In Table 3 we show a comparison between the deep-inelastic structure function \(F_2(x,Q^2,A)\) computed with the APFEL program and with the FK interpolation method, Eq. (2.15), using the theoretical settings given above. The predictions have been evaluated using the EPPS16 sets for two different perturbative orders, FONLL-B and FONLL-C, at sample values of x and \(Q^2\) given by carbon (\(A=12\)) and lead (\(A=208\)) data. We also indicate the relative difference between the two calculations, \(\Delta _\mathrm{rel}\equiv |\mathtt{APFEL}-\mathtt{FK}|/\mathtt{APFEL}\). Here we see that the agreement is excellent with residual differences much smaller than the typical uncertainties of the experimental data, and thus suitable for our purposes.

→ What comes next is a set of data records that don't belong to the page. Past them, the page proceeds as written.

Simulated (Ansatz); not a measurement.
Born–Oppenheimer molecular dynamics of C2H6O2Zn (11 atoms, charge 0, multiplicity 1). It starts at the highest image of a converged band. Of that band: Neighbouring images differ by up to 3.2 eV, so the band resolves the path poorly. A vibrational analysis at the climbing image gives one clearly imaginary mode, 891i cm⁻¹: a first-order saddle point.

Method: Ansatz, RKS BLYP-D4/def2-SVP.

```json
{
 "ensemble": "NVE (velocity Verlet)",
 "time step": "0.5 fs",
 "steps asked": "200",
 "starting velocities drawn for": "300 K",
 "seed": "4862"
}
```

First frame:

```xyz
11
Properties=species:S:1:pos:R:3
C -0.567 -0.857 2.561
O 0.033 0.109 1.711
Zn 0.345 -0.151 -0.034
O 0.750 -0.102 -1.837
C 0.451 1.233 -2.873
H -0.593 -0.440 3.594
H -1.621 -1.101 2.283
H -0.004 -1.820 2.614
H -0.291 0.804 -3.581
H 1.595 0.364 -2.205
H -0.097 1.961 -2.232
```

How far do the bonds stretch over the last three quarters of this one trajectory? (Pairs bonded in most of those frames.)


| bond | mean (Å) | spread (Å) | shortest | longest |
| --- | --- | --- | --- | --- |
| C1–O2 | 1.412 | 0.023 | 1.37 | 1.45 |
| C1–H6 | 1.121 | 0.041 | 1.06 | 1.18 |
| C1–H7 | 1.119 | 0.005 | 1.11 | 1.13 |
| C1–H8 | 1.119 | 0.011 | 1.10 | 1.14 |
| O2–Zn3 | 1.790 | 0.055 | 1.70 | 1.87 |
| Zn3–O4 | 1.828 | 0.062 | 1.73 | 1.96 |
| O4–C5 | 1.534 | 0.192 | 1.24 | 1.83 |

Table 3 Comparison between the deep-inelastic structure function \(F_2(x,Q^2,A)\) computed with the APFEL program and with the corresponding FK interpolation tables. The predictions are given for two different perturbative orders, FONLL-B and FONLL-C, and are computed using the EPPS16 nPDF set with theoretical settings described in the text. The values of x and \(Q^2\) correspond to representative measurements for carbon (\(A=12\)) and lead (\(A=208\)) nuclei. Also given are the relative differences between the two calculations, \(\Delta _\mathrm{rel}\equiv |\mathtt{APFEL}-\mathtt{FK}|/\mathtt{APFEL}\)

Quark flavor decomposition

With the APFELgrid formalism, we can express any DIS structure function in terms of the nPDFs at the initial evolution scale \(Q_0^2\) using Eq. (2.15). In principle, one would need to parameterize 7 independent PDFs: the up, down, and strange quark and antiquark PDFs and the gluon. Another two input PDFs would be required if in addition the charm and anti-charm PDFs are also parameterized, as discussed in [86]. However, given that our input dataset in this analysis is restricted to DIS neutral current structure functions, a full quark flavor separation of the fitted nPDFs is not possible. In this section we discuss the specific quark flavor decomposition that is adopted in the nNNPDF1.0 fit.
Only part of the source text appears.